Today was Sunday.
I arrived at church this morning and far from being ready to learn, I was already ready to go home. I was thinking of leaving after sacrament meeting because that is of course the most important part. But I decided to first say a prayer, I told myself and God that I was preparing for a mission, leaving church early is not exactly a mission prep thing to do, so in my prayer I asked that I would want to be in church today. By the time the first meeting was over, I was ready to stay through sunday school and then come home, and after sunday school I decided to stay for the whole block. And I am glad that I did.

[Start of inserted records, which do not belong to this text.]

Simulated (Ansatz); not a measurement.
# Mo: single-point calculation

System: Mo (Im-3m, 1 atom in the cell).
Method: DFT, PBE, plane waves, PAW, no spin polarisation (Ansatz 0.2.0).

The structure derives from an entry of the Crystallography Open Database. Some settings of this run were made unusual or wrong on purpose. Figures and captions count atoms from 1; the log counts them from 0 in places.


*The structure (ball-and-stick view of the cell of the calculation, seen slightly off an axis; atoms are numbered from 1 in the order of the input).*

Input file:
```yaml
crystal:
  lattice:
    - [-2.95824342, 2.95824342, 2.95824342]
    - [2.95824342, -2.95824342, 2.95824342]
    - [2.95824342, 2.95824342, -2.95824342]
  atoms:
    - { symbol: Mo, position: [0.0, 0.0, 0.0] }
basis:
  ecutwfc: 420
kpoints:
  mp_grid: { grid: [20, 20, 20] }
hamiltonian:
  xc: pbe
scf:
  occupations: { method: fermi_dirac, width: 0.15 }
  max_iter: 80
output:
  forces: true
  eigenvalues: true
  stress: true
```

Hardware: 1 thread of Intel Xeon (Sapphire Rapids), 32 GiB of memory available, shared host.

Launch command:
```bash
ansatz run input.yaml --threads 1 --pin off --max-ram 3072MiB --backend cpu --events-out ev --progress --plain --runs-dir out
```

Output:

I have been praying all the time recently, about pretty much everything and perhaps even too much. The other day in fact I was watching an episode of Buffy, yes, the Vampire Slayer, in a particular intense moment I found myself praying that it would all work out. Embarrassing, I know. It did not in fact work out as I wanted to but as the episode was prefilmed, I was not offended. I also pray about a lot of small things and big things that have been happening recently in my life. I have not always received an immediate solution to my problem but I have been able to maintain a feeling of peace and hope that has allowed me to remain happy even as I have struggled.
My mission papers are almost ready to be submitted, I only have the dental appointment left and it is scheduled for the 26th of may, then the waiting really begins. Sometimes I find myself scared, afraid that I wont be able to keep the schedule of a missionary or be able to break out of my shell enough to actually change the life of another human being for the better, but, in my heart, I know it can and will happen.
As of yet I do not know what exactly I will need physically for my mission, although I am fairly certain skirts will be involved. So if any of you lovely readers have anything cute to offer, I'm game.
I love you and will check in again soon.